Nintendo: The ugly friend of the hot girl?

Nintendo has done some great things in their time. It is the one company to have fanboys and fangirls who don’t get ridiculed at every turn, in fact it’s almost okay to be one (hey, just look at Ninjtendo <3). So when I was asked if I wanted to cover a Nintendo event for Destructoid, I was ecstatic. CTZ contacted me knowing that I lived in Australia and wondered if I could cover this event for Destructoid. He sent me a link to the main news page of Nintendo Australia, which had half a page devoted to the event. The event was a modeling competition that Nintendo was sponsoring for Girlfriend and Schwarzkopf.

[Editor’s note: Liz, we love you, thank you for representing Dtoid down under! -Niero]

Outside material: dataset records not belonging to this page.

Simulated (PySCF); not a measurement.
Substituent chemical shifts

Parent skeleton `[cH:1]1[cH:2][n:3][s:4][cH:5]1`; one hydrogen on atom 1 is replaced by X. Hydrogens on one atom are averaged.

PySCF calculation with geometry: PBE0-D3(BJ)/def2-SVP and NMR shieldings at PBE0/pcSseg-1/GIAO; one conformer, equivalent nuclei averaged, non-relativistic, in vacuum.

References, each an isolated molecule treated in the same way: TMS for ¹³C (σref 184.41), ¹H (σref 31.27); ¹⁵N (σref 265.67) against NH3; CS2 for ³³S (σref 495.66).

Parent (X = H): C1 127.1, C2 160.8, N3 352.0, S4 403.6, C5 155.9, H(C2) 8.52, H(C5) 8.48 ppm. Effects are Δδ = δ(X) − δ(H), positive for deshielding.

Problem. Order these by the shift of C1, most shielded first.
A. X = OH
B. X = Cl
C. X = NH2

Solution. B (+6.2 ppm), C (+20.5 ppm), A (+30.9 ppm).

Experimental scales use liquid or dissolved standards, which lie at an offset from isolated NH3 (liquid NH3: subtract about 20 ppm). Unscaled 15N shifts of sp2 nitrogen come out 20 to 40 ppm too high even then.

Now I have to explain something, something anyone from outside of Australia wouldn’t get at first. Girlfriend is a magazine which generally writes articles on sex, PMS, boys, and schoolyard politics. So sufficed to say, this was a strange match to begin with. Nintendo, the most well known gaming company meets Girlfriend, Australia’s young girl’s bible on period pain and puppy love. However, strange combination aside, I traveled out to the shopping center it was being held at with high hopes for Destructoid in my heart and fear of disappointment in my head.

The event was held at Parramatta, a city in Sydney’s Midwest. I arrived with a female friend of mine at around 9:30 to see hundreds of pubescent girls hoping to make their dreams of becoming a model a reality. The first thing I see other than the hundreds of girls wearing too much makeup was Nintendo’s booth. This consisted of around eight pink and white DSes and a Wii set up for everyone to play. I walked around the area as best I could, trying to dodge more and more girls showing up for their chance at fame.

I took photos of the line of girls that every time I thought I had found the end of, noticed security making more room for more girls. I took photos of the host of the event who was supposed to be attractive yet seemed just excessively effeminate. I took photos of everything I could, but the one photo I was hoping to get seemed more and more elusive by the minute. I wanted to take a picture of one of the girls/contestants even slightly interested in the Nintendo booth. The girls at the front of the line were having their hair and makeup done and getting ready to go on stage for their “walk off,” while the girls throughout the rest of the line continued to look at themselves in mirrors and bitch about the girls on stage.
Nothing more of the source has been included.